Susan's saintly crabapple jelly
My friend and coworker Roger was bragging this week about his wife Susan and a crabapple jelly she had whipped up.
Crabapples are a tiny version of an apple — generally too small to mess with. They're also very tart and found unpalatable by people.
However, people over the years have managed to come up with culinary ways to use them.
Roger brought in some of the jelly Susan made, along with some home-made biscuits, which was a yummy combination. He liked the fact that if you took a spoonful of the jelly, and then returned to the container later, the jelly would have shifted to even out, as if the jelly had not been sampled.
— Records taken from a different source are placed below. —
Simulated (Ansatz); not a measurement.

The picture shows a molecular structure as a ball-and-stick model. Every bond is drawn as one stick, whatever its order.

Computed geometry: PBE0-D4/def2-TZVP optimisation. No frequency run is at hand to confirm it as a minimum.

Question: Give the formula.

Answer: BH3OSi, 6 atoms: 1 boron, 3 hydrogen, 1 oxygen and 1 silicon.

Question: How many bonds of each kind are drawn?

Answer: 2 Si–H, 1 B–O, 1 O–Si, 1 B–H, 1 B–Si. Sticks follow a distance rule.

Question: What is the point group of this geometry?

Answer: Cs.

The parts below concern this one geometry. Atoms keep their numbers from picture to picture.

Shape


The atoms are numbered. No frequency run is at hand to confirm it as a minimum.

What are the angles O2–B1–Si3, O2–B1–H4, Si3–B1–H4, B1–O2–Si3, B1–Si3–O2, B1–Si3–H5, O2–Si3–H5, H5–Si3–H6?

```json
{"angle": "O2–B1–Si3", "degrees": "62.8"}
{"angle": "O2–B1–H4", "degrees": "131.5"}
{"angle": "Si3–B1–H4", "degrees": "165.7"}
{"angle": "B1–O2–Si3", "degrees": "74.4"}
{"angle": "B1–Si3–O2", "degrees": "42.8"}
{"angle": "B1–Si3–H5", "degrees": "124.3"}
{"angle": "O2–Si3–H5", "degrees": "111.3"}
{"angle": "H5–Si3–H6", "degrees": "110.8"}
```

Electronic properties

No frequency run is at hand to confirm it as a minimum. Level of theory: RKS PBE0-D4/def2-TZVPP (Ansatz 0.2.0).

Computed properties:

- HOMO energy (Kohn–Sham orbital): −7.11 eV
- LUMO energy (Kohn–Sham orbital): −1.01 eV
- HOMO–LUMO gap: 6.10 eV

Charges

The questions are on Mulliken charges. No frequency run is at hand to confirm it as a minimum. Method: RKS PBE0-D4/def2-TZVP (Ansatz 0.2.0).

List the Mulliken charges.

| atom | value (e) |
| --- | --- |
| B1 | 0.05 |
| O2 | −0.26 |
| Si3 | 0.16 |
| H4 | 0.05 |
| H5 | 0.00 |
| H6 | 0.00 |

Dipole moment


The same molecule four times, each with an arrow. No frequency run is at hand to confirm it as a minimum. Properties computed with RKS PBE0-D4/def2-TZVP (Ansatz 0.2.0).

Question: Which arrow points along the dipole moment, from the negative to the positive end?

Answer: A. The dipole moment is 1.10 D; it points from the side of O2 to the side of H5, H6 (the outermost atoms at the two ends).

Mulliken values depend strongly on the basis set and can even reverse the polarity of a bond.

Our professional taste test team at the Enterprise-Record agreed that Susan's crabapple jelly was indeed yummy and a rare treat.
Susan's recipe:
1. Juice the crabapples. (I have a steamer/juicer -- makes it easy.)
2. Measure equal parts crabapple juice and white sugar into a large saucepan.
3. Cook until the mixture "thickly coats" a metal spoon.
4. Pour into sterile jars and seal with two-part sterile lids.
5. Process in water bath. (I usually just turn them upside down for 5 minutes, then turn them over again.)
Extra cooking tips:
The syrup jells better when batches are kept small. A mixture of 4 cups juice and 4 cups sugar is about as much as I'd recommend cooking down at once. Then again, since it doesn't have to be stirred or tended while it's cooking, doing several small batches is as easy (maybe easier?) than one large one.